In this edition of This Week In Data we discuss:
Global concerns and its fall out on India
Divergence between CPI and WPI
Decline in Exports but improving trade balance
We must start with global developments. Last week was SVB and this week was Credit Suisse. Equity markets have fallen and estimates of interest rate hikes from the Fed have been pared. From an Indian perspective, there is no direct impact of these global developments. However, we are tightly integrated into global trade as well as finance. And thus, any sustained dislocation in financial markets will impact India, as we saw during the global financial crisis. And financial markets are reflexive, so a sustained dislocation in financial markets will impact the real economy – both abroad and in India. And this bout of financial sector stress comes in the midst of (or perhaps due to) the steepest monetary tightening cycle in at least the last few decades.
So, the question for the central banks is whether the banking issues in the banking sector are likely to become a full-blown crisis (and 2008 is the parallel here) or whether it is just a storm in the teacup. If in their judgement, it is the latter it is possible to treat this mini-crisis as a liquidity issue and treat it with dollops of liquidity (or extend deposit insurance like what was done with the SVB) while at the same time continuing to hike rates and increasing the cost of capital which will pressure risk assets. And it is pertinent to note in this context that a day after the Credit Suisse issue came to the fore, the ECB delivered a 50bps increase in the policy rate. The Fed funds futures rates suggest that markets have pared down their expectation of a rate hike in the next week - a week ago the fed fund futures were suggesting a 40% probability of a 50bps hike and a 60% probability of a 25bps hike. As of today though, they are suggesting a 88% probability of a 25bps hike and a 12% probability of no increase.

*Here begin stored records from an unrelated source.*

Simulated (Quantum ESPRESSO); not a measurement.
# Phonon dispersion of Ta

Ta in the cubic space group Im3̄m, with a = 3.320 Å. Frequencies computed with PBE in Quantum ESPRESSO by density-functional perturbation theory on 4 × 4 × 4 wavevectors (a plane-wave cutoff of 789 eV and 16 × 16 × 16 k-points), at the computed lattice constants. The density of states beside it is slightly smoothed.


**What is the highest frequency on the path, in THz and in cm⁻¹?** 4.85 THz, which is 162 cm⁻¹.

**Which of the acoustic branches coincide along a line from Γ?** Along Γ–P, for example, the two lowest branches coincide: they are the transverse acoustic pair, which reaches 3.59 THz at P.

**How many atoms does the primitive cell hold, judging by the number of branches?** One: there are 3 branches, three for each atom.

But we still have a few days to go before the Fed meeting. And if a lot can happen over (a cup of) coffee, then a few days is time enough for several cups of coffee 😊
Back home, we got both the CPI and WPI data for February this week and they both point in different directions. The CPI inflation remained elevated at 6.4% (~10bps decline from January) while the WPI inflation declined sharply to a 25-month low of 3.9% YoY in February from 4.7% in January. While the CPI inflation remains close to its recent highs (7.8% in August last year), the WPI inflation is down more than 12ppt from its recent peak (16.6% in May last year). So, what to make of this divergence?
Consumer prices are thus currently rising faster than wholesale prices. This reflects two things. Firstly, the pass-through of the increase in commodity prices to consumers is still incomplete. And second, factors other than global commodity prices (such as domestic food prices) are also currently driving consumer prices. The lower WPI inflation will feed into lower nominal GDP growth, and this is also one of the factors that will weigh on credit growth. Nominal GDP growth is thus likely to be in the single digit during the current quarter and decelerate further to mid-single digits during the June quarter.
The CPI data is a bit tricky. On a standalone basis, the two CPI prints since the Feb rate review have been negative and core inflation remains sticky at over 6%. Given the hawkish guidance in the Feb policy, the case thus remains for another 25bps rate hike in April, and possibly more in June. However, as discussed above the global backdrop has changed. Oil prices have declined sharply, and the risk environment has deteriorated. And things may change again between now and early April when the MPC meets. So, the rate decision by the RBI will largely depend on how the global situation evolves and what the Fed does next week.
Merchandise exports declined 8.8% YoY in February as per the quick estimates against a 6.6% decline in January. This is the 4th month in the last 5 that exports have declined. The decline in exports is pretty much across the board. Of the 30 quick estimate categories, only 13 categories have seen a growth in exports in the last three months. And these 13 categories total up to less than 20% of exports. Petroleum products and Textiles are the biggest contributors to this decline. They have seen exports decline almost 20% YoY in the past three months. Among the other large categories, engineering goods have seen a 10% decline while Gems & Jewellery and Chemicals have seen a 6-7% decline. Electronics goods remain the bright spot for exports growing 40% YoY over the past three months.
The good news though is that even merchandise imports are declining and thus the trade balance has narrowed significantly – from a peak of US$~29bn in July last year to just over US$17bn in February. Indeed, the trade deficit declined on a YoY basis in February for the first time since June 2021! So, the moderation in the trade deficit, even before the recent decline in Oil prices will take some pressure on the currency even if capital flows turn a bit wobbly due to the recent global events.
Imports declined over 8% YoY in February and have declined by 5% over the past 3 months. A large part of this decline in imports is due to lower Gold imports – gold imports declined over 60% YoY in the last three months. The other categories that have seen a double-digit decline in imports are Gems & Jewellery, Electronic goods, Fertilisers and Chemicals.